Max-Margin Token Selection in Attention Mechanism

Attention mechanism is a central component of the transformer architecture which led to the phenomenal success of large language models. However, the theoretical principles underlying the attention mechanism are poorly understood, especially its nonconvex optimization dynamics. In this work, we explore the seminal softmax-attention model $f(\boldsymbol{X})=\langle \boldsymbol{Xv}, \texttt{softmax}(\boldsymbol{XWp})\rangle$, where $\boldsymbol{X}$ is the token sequence and $(\boldsymbol{v},\boldsymbol{W},\boldsymbol{p})$ are trainable parameters. We prove that running gradient descent on $\boldsymbol{p}$, or equivalently $\boldsymbol{W}$, converges in direction to a max-margin solution that separates $\textit{locally-optimal}$ tokens from non-optimal ones. This clearly formalizes attention as an optimal token selection mechanism. Remarkably, our results are applicable to general data and precisely characterize $\textit{optimality}$ of tokens in terms of the value embeddings $\boldsymbol{Xv}$ and problem geometry. We also provide a broader regularization path analysis that establishes the margin maximizing nature of attention even for nonlinear prediction heads. When optimizing $\boldsymbol{v}$ and $\boldsymbol{p}$ simultaneously with logistic loss, we identify conditions under which the regularization paths directionally converge to their respective hard-margin SVM solutions where $\boldsymbol{v}$ separates the input features based on their labels. Interestingly, the SVM formulation of $\boldsymbol{p}$ is influenced by the support vector geometry of $\boldsymbol{v}$. Finally, we verify our theoretical findings via numerical experiments and provide insights.

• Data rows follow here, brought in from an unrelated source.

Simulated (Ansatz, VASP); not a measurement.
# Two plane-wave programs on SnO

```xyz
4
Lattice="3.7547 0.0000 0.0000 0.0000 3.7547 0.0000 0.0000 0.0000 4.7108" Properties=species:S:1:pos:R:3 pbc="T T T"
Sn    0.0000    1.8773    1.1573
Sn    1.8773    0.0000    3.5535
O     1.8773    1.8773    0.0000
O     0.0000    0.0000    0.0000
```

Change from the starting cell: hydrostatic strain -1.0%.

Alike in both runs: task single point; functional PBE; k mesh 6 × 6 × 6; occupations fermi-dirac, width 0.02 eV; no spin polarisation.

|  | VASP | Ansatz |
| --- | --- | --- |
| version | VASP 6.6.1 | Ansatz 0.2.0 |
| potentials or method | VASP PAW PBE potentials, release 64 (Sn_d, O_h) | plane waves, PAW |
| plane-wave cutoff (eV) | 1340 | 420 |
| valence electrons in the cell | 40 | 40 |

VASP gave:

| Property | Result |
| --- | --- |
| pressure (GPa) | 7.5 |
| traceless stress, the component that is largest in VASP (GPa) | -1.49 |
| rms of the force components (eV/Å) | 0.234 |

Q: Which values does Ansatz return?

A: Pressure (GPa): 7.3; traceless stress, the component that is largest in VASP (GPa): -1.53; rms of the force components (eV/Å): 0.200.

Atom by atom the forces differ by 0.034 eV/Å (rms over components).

翻译：注意力机制是Transformer架构的核心组成部分，其推动了大语言模型取得显著成功。然而，注意力机制背后的理论原理仍未被充分理解，尤其是其非凸优化动力学特性。在本工作中，我们探索了经典softmax注意力模型 $f(\boldsymbol{X})=\langle \boldsymbol{Xv}, \texttt{softmax}(\boldsymbol{XWp})\rangle$，其中 $\boldsymbol{X}$ 为令牌序列，$(\boldsymbol{v},\boldsymbol{W},\boldsymbol{p})$ 为可训练参数。我们证明，对 $\boldsymbol{p}$（或等价地对 $\boldsymbol{W}$）运行梯度下降时，其方向收敛于一个将$\textit{局部最优}$令牌与非最优令牌分离的最大边际解。这清晰地形式化了注意力作为一种最优令牌选择机制。值得注意的是，我们的结果适用于一般数据，并精确刻画了令牌$\textit{最优性}$与值嵌入 $\boldsymbol{Xv}$ 及问题几何结构的关系。我们还提供了更广泛的正则化路径分析，证明了即使在非线性预测头中，注意力仍具有最大化边际的特性。当使用逻辑损失同时优化 $\boldsymbol{v}$ 和 $\boldsymbol{p}$ 时，我们识别了正则化路径方向收敛到各自硬间隔SVM解的条件，其中 $\boldsymbol{v}$ 根据标签对输入特征进行分离。有趣的是，$\boldsymbol{p}$ 的SVM形式受 $\boldsymbol{v}$ 的支持向量几何影响。最后，我们通过数值实验验证了理论发现并提供了相关见解。